Shaper: Tom Bracht, Dave Bracht

Location: Ocean View, DE

About: [Excerpt from feature on Drift Surf Shop, Nov 2019]

If the brothers’ boards are top notch today, it’s in no small part due to expert mentoring, not only from Brent Clark but also from other industry greats. Both Tom Dave have built relationships with experienced board builders who have influenced their shaping, glassing and overall process. One of them is Lynn Shell from the Outer Banks, who has hand shaped more than 30,000 surfboards for HIC, WRV, Superbrand, and his own line, Shell Shapes & Designs. Shell, whom Dave and Tom consider a close family friend, offered to take Tom under his wing and teach him his way of shaping. Tom remembers, “I spent like a weekend working with him. It was like, everything was so much better. My accuracy was so [much better]. I could make two boards exactly the same. And so, I credit a lot to him.”

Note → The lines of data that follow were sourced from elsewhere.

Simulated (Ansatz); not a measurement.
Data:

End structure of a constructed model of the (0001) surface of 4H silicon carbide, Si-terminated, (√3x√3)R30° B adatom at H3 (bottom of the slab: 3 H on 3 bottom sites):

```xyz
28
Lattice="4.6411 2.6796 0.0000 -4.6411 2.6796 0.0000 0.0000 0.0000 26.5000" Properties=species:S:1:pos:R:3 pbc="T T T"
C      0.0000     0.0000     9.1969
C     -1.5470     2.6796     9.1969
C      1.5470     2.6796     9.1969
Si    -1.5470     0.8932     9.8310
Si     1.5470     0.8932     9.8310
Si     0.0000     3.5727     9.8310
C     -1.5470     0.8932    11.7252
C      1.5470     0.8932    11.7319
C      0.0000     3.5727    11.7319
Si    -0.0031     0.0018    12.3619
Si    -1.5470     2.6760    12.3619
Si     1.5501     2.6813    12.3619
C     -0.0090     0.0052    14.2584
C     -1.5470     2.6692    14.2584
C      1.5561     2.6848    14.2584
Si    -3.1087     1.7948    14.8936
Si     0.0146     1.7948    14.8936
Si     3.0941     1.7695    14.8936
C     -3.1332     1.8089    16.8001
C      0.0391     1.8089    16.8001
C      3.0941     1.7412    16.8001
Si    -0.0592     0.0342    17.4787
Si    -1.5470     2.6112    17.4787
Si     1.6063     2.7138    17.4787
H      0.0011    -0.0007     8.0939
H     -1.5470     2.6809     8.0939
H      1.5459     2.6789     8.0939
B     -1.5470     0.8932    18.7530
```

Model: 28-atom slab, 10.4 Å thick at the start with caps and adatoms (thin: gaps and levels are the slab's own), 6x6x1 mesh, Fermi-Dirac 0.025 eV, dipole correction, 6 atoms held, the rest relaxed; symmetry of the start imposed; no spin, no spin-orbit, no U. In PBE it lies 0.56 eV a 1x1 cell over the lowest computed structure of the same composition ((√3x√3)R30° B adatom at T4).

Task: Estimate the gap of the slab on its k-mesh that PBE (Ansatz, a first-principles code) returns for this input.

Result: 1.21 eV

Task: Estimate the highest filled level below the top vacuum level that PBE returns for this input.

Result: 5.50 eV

Tom and Dave also credit Joey and Tianna Mattos of Maker Surfboards with teaching them tricks of the trade. Joey shapes and his wife, Tianna, glasses the boards they build out in Maui. They’re a “sick team,” says Tom. Dave agrees: “The same passion that we had, is what they had”. Since connecting a few years ago, Tom or Dave have been on the phone with Joey on a near daily basis, exchanging ideas and learning from one other. He’s “been like a long-lost brother” to us, says Tom fondly. Over the years, Joey and Tianna have shared little tips here and there, things that might seem like not so big a deal, but, in Dave’s words, have been “a total game changer”. Simple things that the best shapers and glassers do, that make all the difference. And of course, those are secrets the brothers hold close to the chest.

A key factor that sets Brother boards apart from a lot of what’s out there is that they are made by hand from start to finish. They make all their own board templates, starting off with chalk drawings in front of their house. “There’s these little kids that live down the street, and we have more sidewalk chalk drawings than they do,” jokes Dave. From there, Tom starts with a raw blank, cuts it out by hand, shapes it with a planer, and punches the fins. No machines here. From that point, Dave does the glassing and then either of them might do the sanding, plus some ‘secret’ final steps. Being brothers keeps them extra accountable for the resulting product: they’re hard on each other and don’t mince words. Dave has no problem telling Tom if a board was poorly shaped. And Tom remarks that for years he was “…pulling my hair out because I was really hard on Dave.”